This article provides an example that shows how to create and register a DaCS user error handler.
DaCS provides support for registration of user-created error handlers, which are called under certain error conditions. The error handlers can be called for synchronous or asynchronous errors.
In SDK 3.0, any synchronous error reported to the error handlers can cause the process to abort. This happens when DaCS has detected a fatal error from which it cannot recover. Asynchronous errors include child failures (from the host process) and termination requests from a parent (from the accelerator process). Abnormal child termination can cause the parent to abort after calling all registered error handlers.
A normal child exit with a non-zero status can be reported asynchronously to the error handlers, but the process does not abort. This enables the parent process to determine whether the non-zero exit represents an error condition.
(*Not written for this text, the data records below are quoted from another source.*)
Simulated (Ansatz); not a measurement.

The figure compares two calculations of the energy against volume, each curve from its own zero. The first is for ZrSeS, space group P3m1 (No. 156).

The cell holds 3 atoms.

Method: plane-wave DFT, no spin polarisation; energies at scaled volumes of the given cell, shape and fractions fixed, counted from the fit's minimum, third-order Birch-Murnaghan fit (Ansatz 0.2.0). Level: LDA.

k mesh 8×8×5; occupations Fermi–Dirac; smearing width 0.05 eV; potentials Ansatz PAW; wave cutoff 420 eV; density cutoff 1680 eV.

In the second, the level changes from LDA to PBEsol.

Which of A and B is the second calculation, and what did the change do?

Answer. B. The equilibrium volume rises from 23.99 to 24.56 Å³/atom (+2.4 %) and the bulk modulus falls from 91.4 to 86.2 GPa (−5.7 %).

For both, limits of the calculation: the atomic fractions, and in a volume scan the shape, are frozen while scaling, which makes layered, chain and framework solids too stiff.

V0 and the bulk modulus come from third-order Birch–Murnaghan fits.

When it is called, a user error handler is passed an error object
that describes the error, which can be inspected using services provided. The
error object contains the DE and PID of the failing process. These can be
used to call dacs_de_test() to reap its status
and so allow another process to be started on that DE.
The DaCS library uses the SIGTERM signal to
handle asynchronous errors and termination requests. A dedicated error
handling thread is created in
dacs_runtime_init() for this purpose.
Applications using the DaCS library should not create any application
threads before calling dacs_runtime_init(). No
application thread should unmask this signal.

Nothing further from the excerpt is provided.